For the longest while, I was glad that Java didn't have support for enumerated types. I've used them in C and C++ but I often ended up in that weird place that calls for the Replace Type Code with State/Strategy refactoring: I start writing a switch statement that uses the enum and I know that the code in the cases could be in a class, if only I had one instead of the enum.
A few days ago, I was working on some Java code that was going to use in a session at the Better Software conference in San Francisco. It involved navigating a player through a game. The simplest thing was to create an enum called Direction:
public enum Direction
{
NORTH,
SOUTH,
EAST,
WEST,
}
So far, so good.
I continued working and I noticed that one of the things that I really needed to do was find the opposite of a direction. If Direction was a class it would be easy to do it in a nice OO way, I could just add a getOpposite() method.
Man! My first attempt at using enums in Java 5 and I hit a wall. "But wait!", I said to myself. I remembered that enums can have instance fields and methods in Java:
public enum Direction
{
NORTH,
SOUTH,
EAST,
WEST;
public Direction getOpposite() {
...
}
}
The trick is figuring out what code to put in getOpposite().
Ideally, it would've been great to set the opposite of each Direction on construction and return that value from getOpposite(). Initially, it looked like that was possible, too. I found that you can pass arguments to enum values on construction. The syntax is a little odd:
public enum Direction
{
NORTH(SOUTH),
SOUTH(NORTH),
EAST(WEST),
WEST(EAST);
Direction opposite;
Direction(Direction opposite) {
this.opposite = opposite;
}
public Direction getOpposite() {
return opposite;
}
}
Unfortunately, this doesn't compile. The compiler tells us that the field SOUTH can't be referenced before it is declared. It looked like the only workaround was to do the following, and you have to admit it is pretty nasty:
public Direction getOpposite() throws DirectionException {
Direction opposite;
switch(this) {
case NORTH: opposite = SOUTH; break;
case SOUTH: opposite = NORTH; break;
case EAST: opposite = WEST; break;
case WEST: opposite = EAST; break;
default:
throw new DirectionException("Direction with no opposite:" + this);
}
return opposite;
}
The exception is particularly galling. Some statically typed languages make it a compile-time error when a switch on an enumeration doesn't cover all the cases. With Java, we're left with a possible runtime error. That doesn't seem to fit the spirit of the language.

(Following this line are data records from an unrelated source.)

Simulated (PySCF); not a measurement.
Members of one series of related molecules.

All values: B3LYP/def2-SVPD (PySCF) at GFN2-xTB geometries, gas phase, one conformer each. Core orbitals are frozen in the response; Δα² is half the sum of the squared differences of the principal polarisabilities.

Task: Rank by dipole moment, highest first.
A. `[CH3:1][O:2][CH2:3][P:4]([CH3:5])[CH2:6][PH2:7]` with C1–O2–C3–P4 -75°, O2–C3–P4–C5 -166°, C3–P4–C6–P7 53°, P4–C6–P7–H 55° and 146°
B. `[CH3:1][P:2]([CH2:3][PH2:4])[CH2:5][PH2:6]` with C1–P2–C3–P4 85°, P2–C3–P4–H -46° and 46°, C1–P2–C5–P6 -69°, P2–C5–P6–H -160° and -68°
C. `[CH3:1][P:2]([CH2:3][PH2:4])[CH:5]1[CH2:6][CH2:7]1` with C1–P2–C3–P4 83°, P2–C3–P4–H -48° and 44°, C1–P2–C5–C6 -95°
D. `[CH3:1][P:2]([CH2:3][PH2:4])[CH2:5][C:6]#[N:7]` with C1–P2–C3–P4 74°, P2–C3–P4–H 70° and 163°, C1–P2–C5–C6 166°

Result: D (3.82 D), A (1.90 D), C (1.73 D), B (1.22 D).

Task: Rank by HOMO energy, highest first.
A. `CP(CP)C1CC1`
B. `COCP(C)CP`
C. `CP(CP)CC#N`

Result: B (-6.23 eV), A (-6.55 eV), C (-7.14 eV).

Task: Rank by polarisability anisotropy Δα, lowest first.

After a bit more reading, I discovered a solution. We can have instance-specific methods on enumerations like this:
public enum Direction {
NORTH { public Direction getOpposite() { return SOUTH; }},
EAST { public Direction getOpposite() { return WEST; }},
SOUTH { public Direction getOpposite() { return NORTH; }},
WEST { public Direction getOpposite() { return EAST; }};
public abstract Direction getOpposite();
}
It seems like the Java 5 designers handled the evolutionary change case well. You can start with an enum and move to classes pretty easily, but it makes me wonder whether it would've just been easier to start with enums as classes:
public abstract class Direction {}
public class North extends Direction {}
public class South extends Direction {}
public class East extends Direction {}
public class West extends Direction {}
and let them evolve into this:
public abstract class Direction {
public abstract Direction getOpposite();
}
public class North extends Direction {
public Direction getOpposite() { return new South(); }
}
...
Next time I feel the need for an enum, I might do that instead.
> Some statically typed languages make it a compile-time error when a > switch on an enumeration doesn't cover all the cases.
Indeed. In SML it is actually a warning required by the Definition. Here is how the same example would look in SML:
datatype direction = NORTH | SOUTH | WEST | EAST
val opposite = fn NORTH => SOUTH | SOUTH => NORTH | WEST => EAST | EAST => WEST
The textbook solutions to simulating variant types in OO languages can lead to extremely complex code. I recall browsing through a book on writing compilers in Java. The book used the Composite pattern to represent an AST and the Visitor pattern to manipulate ASTs. The implementation required literally about 5 to 10 times more code (one Java file [10 or more lines] + one method [3 or more lines] in a visitor for each AST constructor) than the equivalent would have required in SML using variant types and pattern matching (one variant constructor [1 line of code] + one match clause [1 or more lines] for each AST constructor).
> <pre> > public abstract class Direction {} > public class North extends Direction {} > public class South extends Direction {} > public class East extends Direction {} > public class West extends Direction {} > </pre> > > <p>and let them evolve into this:</p> > > <pre> > public abstract class Direction { > public abstract Direction getOpposite(); > } > > public class North { > public Direction getOpposite() { return new South(); > h(); } > } > ... > </pre> > > <p>Next time I feel the need for an enumeration, I might > do that instead.</p>
You can write code using classes almost identical to that of enums. Your second example is of another spirit: it uses named subclasses and provides no instances (as well as obvious singleton). Enums in Java 5 are laguage wrapping of well known enums pattern (providing some code skipping and naming):
public abstract class Direction{ private Direction(){} public abstract Direction getOpposite(); public final static Direction EAST=new Direction(){ public Direction getOpposite(){return WEST;}}; // and so on }
The key to solving this is to remember that Direction has a magnitude. That is, on a conventional x-y axis, EAST is 0 degrees (positive x-axis), North is Positive y-axis (90 degrees), etc.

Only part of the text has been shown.